The Sabre would definitely have been bigger with poppet valves and OHCs. Or even if it had pushrod overhead valves (like most radials did).

The advantage of the sleeve valve was claimed to allow more boost for a certain compression ratio, or conversely more compression ratio for a given boost. The Sabre used 7:1 CR compared to Rolls-Royce's usual 6:1, and yet was able to take similar amounts of boost.

I agree about the Vulture - many don't. It's a pity that Rolls-Royce did a version of the Sabre rather than a liquid cooled sleeve valve X engine. The Pennine was an air cooled X, and was more compact than the Eagle.
 
Wuzak is correct about the short stroke allowing the high rpm.

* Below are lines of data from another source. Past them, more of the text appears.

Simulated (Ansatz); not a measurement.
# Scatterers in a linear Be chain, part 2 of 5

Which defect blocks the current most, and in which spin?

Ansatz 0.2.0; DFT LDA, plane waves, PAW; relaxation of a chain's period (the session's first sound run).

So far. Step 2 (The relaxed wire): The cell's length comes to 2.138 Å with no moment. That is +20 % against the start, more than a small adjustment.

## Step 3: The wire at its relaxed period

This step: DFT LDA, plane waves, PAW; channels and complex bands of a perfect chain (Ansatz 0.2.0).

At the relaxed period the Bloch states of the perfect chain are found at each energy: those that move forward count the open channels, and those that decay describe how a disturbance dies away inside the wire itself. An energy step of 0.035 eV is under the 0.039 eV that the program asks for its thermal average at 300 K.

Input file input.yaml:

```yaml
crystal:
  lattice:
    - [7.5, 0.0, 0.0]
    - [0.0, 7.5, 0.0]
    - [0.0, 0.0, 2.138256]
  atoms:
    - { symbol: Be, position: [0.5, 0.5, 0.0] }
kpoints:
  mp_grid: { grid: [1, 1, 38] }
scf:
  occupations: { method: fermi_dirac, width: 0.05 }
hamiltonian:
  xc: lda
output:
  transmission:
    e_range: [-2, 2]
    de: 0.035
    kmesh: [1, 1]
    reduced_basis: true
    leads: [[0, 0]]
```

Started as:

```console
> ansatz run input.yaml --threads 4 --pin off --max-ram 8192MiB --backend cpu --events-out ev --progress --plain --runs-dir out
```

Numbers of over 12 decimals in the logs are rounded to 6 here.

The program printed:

The big push for sleeve valves started back in the 20s and it had a lot of theoretical advantages. Many of these advantages did prove out only when compared to poppet valve engines of the 1920s. Both camps were moving targets. By the time the sleeve valve was perfected many of the problems with the poppet valve had been solved.
The sleeve valve solved the problem of the exhaust valve being a "hot spot" that caused detonation. But in the 1920s few exhaust valves used a liquid coolant inside to transfer heat up the stem. By 1940 some people were even starting to use sodium salt cooled valves on intakes as well as the exhausts. More had been learned about supporting the valve stem and providing long valve guides to transfer heat from the valve to the head and cooling medium, air or liquid. Valve spring breakage had been more than common in the 1920s, by 1940 valve spring breakage had been reduced to much lower levels due to improved spring steels, different methods of drawing the spring wire, heat treatment and shot peening.
Much is made of the reduced number of parts in the valve train, which is true, but little is said about what kind of parts. Find a cut away of a Hercules engine that shows the gear train for the sleeve valves. It makes a Swiss watch look like a sun dial. Push rods and rocker arms are much easier to make by the hundred than gears.
The claim that the sleeve valve cylinder head is much smaller also needs looking at. It is in theory but in para rice, at least on air-cooled engines the need for adequate finning requires a head almost as large as the poppet valve engines, at least no vast difference can be found between radials of both types that use a similar stroke.
 
There is another aspect to this. The teething troubles and lack of reliabillity of the early Sabres is often attributed to the sleeve valves along with quality coontrol issues at Napier and its suppliers.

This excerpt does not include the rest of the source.